7.2. Google's Parts
Google's parts can, roughly speaking, be divided into the following categories:
Obviously, many of these aspects of Google are beyond the scope of this book, which focuses on making money with Google advertising and the AdSense and AdWords programs. This section explains the parts of Google you should know about with this selective focus.
Google is a moving target; it's constantly innovating, releasing software, and acquiring software companies. No static list of Google parts is ever likely to be up-to-date or final.
You'll find software that Google is still playing with at Google Labs , http://labs.google.com. If you go to Google Labs, you can try out this software. Many of the "graduates" of Google Labs are now real, live Google parts.
Some of the parts of Google can be opened directly from the Google home page , http://www.google.com. If you don't see the link you are interested in on the Google home page, open the Google Services and Google Tools page by clicking the More link on the Google home page.

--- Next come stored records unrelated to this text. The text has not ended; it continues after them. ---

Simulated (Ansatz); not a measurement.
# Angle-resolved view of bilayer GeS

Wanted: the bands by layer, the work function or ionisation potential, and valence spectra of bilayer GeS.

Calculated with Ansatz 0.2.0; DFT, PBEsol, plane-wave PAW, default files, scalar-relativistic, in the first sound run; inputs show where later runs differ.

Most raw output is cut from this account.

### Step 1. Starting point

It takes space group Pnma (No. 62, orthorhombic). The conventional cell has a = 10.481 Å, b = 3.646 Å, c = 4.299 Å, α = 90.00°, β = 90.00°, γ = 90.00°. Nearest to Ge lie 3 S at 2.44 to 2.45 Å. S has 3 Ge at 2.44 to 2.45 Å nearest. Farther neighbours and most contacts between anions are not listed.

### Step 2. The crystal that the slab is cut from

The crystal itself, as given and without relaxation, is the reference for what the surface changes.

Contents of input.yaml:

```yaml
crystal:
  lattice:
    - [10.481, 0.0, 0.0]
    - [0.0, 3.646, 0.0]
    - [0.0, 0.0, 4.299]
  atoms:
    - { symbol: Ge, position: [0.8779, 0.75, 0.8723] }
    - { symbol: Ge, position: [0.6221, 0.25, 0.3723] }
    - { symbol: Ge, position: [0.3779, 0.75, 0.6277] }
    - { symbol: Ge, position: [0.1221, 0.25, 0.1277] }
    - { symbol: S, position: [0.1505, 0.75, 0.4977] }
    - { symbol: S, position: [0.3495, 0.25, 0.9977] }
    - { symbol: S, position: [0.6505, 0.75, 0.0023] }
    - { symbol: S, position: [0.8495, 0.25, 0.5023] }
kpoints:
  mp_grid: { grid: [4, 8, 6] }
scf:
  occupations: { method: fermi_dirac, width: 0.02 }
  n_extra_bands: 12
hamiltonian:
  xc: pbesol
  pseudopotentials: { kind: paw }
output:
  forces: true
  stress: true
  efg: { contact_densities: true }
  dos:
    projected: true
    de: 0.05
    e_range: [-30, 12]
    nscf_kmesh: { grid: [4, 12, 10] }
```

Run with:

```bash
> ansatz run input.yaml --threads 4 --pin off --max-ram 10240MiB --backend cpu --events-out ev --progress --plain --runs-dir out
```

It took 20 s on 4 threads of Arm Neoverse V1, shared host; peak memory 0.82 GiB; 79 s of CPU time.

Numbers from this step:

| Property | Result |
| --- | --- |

You'll find links to almost all the parts of Google from the Google Services and Google Tools page; I'll also provide a direct address to each Google part I discuss in the body of that section.
7.2.1. Advanced Search
Google Advanced Search , shown in Figure 7-3, can be opened using the URL http://www.google.com/advanced_search. Google Advanced Search implements the operators explained in "Google Syntax and Operators" earlier in this chapter (and a number of additional operators which I didn't explain) using a visual interface, so you don't need to enter the operators as part of a search query.
Figure 7-3. Google Advanced Search lets you implement sophisticated searching without understanding Google's query language
Blogger, http://www.blogger.com, is one of the largest hosted blogging services on the Web. Blogger hosts hundreds of thousands of blogs, and it is free and easy to use. From an advertiser's viewpoint Blogger (and other hosted blogging services) are interesting, because they provide Google with a venue for AdWords contextual ads, categorized by the specific interest of the blog author.
Google Catalogs , http://catalogs.google.com, is a library of scanned mail-order catalogs that users can search. There's no charge for getting a catalog included in this list, and Google does not currently place advertising on the catalog search results pages. But you may want to know that the listings from Google Catalogs can show up in regular Google search results and accept that these listings are possible competition for merchandise items of your own.
Google Code , http://code.google.com, is a centralized repository of all the APIs, documentation for developers, Google open source projects, and everything else related to programming Google (see Part IV for information about programming the Google AdWords API).
Google Directory uses the categorization scheme and sites selected by the Open Directory Project (ODP) to find information that has been vetted by volunteer editors familiar with a particular subject. The URL for Google Directory is http://directory.google.com. As I explain in Chapter 2, the ODP is important to you if you want to drive traffic to your site. You can use Google Directory to explore Google's use of the ODP taxonomy.
Froogle, http://froogle.google.com, is a comparative, searchable shopping service. It's currently free for merchants to list their offerings with Froogle, and as far as can be told, Google makes no money from Froogle. It should be in the sites of businesses working with the Google advertising programs, however, because Google will eventually do something to monetize this service and Froogle may end up competing with merchants who advertise on other parts of the Google network.
Google Local , http://local.google.com, is used to pinpoint information related to a particular place. This is achieved by searching billions of web pages for information about local businesses, then cross-checking those results with Yellow Pages data. There are several implications for advertisers: Google Local results pages are excellent advertising venues for local businesses who have signed up with AdWords. Google Local has excellent mapping features and is very convenient to use. The trend that is underway of advertising moving from newspapers and Yellow Pages to the Web will only accelerate as people become more accustomed to using Google Local, meaning that it will become even more important for advertisers to learn to work with AdWords.
7.2.8. Personalize Your Home Page
Personalize Your Home Page, http://www.google.com/ig, presents a variety of news feeds and other information on the Google Home Page. Figure 7-4 shows a generic version of this customized home page.
Figure 7-4. Google's personalized home page feature lets you add news feeds, weather, stock quotes, and more
At this time, it's hard to know for sure where Google is going to go with the home page personalization feature, but it's worth watching for advertisers because opening up the Google start pages to different kinds of information suggests that Google may extend the kinds of advertising it accepts.
Google Print , http://print.google.com, lets users search through books submitted to the program by publishers and other copyright holders. Google takes care of scanning the books and hosting the resulting pages on Google servers. These pages are then used by Google to display contextual ads. A portion of the revenue from the ads is paid by Google to the owner of the materials.
Google Scholar lets you search for academic, peer-reviewed articles and citations. You can open Google Scholar at http://scholar.google.com. Although Scholar has had some rather mixed reviews, it is certainly one of the largest free repositories online of scholarly materal, and Google Scholar search results are another place Google displays contextual advertising.